PSE index seen to revisit 8,000
THE LOCAL stock barometer can revisit the 8,000 level and sustain its uptrend over the long term on the back of strong Philippine macroeconomic fundamentals, an economist from Maybank ATR Kim Eng Securities said.
In a forum organized by Sun Life of Canada (Philippines) last week, Maybank ATR Kim Eng Securities economist Luz Lorenzo said that even if domestic economic growth had slowed down since last year, it was still the best performing economy in Southeast Asia.
For this year, Lorenzo downgraded her full-year gross domestic product (GDP) growth forecast to 6.4 percent from 7 percent, but noted that this would still turn out to be the strongest growth pace among the major economies of Southeast Asia.
“Because of these fundamentals, we will continue to attract foreign as well as domestic investors. We will have low interest rates, which are good for investments, for direct investments, for investments in construction, equipment and also for investing in the equity market,” Lorenzo said.
Maybank ATR Kim Eng is expecting average corporate earnings to grow by 16 percent this year. Average earnings per share of the stockbrokerage house’s basket of stocks is seen to grow by 12 to 13 percent. This basket of stocks is not too far from the components of the Philippine Stock Exchange index (PSEi) except for the inclusion of some mid- and small-cap stocks.
By the end of the year, Lorenzo said it was possible for the index to return to the 8,000 levels and sustain its upswing.
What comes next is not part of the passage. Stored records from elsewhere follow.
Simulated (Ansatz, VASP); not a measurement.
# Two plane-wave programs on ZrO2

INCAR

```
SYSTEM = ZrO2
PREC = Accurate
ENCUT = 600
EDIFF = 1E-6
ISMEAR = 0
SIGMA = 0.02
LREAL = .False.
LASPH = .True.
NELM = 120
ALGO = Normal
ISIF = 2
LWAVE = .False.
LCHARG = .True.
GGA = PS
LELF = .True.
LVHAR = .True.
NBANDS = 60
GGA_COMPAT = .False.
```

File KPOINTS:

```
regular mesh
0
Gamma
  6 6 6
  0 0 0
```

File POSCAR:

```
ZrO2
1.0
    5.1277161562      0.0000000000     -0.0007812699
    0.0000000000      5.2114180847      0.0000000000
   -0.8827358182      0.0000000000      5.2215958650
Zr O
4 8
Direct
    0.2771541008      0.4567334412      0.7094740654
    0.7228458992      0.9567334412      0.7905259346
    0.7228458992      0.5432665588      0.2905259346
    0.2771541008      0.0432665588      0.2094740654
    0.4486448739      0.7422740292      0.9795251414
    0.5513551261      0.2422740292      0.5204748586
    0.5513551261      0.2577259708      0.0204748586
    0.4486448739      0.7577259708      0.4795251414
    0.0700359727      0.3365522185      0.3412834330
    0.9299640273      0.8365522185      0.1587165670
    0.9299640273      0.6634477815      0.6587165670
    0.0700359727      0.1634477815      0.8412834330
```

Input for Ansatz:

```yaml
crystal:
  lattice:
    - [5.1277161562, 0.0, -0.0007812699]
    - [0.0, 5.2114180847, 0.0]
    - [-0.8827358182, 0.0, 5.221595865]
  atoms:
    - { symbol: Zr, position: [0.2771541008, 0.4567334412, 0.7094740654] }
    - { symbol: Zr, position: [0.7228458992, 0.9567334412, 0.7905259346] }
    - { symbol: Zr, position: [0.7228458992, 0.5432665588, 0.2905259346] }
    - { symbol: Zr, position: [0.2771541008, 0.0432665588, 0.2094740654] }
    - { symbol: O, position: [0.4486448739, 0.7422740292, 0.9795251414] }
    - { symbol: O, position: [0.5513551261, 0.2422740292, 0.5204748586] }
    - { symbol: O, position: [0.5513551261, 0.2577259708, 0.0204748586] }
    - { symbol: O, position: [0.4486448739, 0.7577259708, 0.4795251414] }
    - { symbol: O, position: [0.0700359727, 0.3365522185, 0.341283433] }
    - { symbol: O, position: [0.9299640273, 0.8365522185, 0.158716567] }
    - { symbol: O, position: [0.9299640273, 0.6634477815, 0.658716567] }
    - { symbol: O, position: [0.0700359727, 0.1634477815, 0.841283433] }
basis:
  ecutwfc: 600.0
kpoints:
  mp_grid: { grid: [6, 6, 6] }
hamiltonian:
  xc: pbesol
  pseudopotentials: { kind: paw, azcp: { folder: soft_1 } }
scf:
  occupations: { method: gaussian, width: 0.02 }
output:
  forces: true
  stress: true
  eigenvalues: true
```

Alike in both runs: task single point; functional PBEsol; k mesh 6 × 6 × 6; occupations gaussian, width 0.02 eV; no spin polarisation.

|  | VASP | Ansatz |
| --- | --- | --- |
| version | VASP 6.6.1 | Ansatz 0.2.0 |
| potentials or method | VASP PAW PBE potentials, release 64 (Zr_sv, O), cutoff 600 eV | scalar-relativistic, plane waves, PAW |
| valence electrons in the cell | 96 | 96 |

“We’re not bullish because there’s (a presidential) election next year. We’re bullish because of the economic fundamentals. That’s the source of optimism,” she said.
Lorenzo said the short-term volatility seen in the local stock market recently had to do with foreign flows. In the early part of the year, she noted that there was large net foreign buying that led the index to new peaks (8,100) in April. But as jitters over the Greek debt crisis, the stock market rout in China and the US Federal Reserve’s imminent interest rate increase intensified, she said that was when foreign investors started selling out of the market.
However, Lorenzo noted that prior to 2012—when the Philippine sovereign got the much-coveted investment-grade rating from major credit watchdogs—net inflows were actually much smaller than what the local bourse was seeing now.
She said foreign flows would soon return, noting that the Philippine growth story remained compelling.
“When you compare the fundamentals of the Philippines in terms of fiscal space, in terms of current-account surplus, in terms of liquidity, in terms of banking strength, there are not that many countries with the same characteristics,” Lorenzo said. “The long-term growth story of the Philippines is intact.”
Lorenzo said she was hoping that the US Fed would start its interest rate increases soon to remove such overhang on the market. As the Greek crisis had been resolved with a new bailout deal with the European Union and the stock market shakeout in China would likely be temporary, she said the waiting game on the US Fed was now the single-biggest uncertainty for the market.
If the US Fed raises its targeted interest rate, now at near-zero level, by 25 basis points this year and by 50 basis points in 2016, she said the market could deal with it.
The PSEi has been rising for the seventh straight year after bottoming out at 1,704.41 in Oct. 28, 2008, amid the US-epicentered global financial crunch. As of Thursday’s close, the PSEi stood at 7,617.13, marking a year-to-date gain of 386.56 points or 5.3 percent.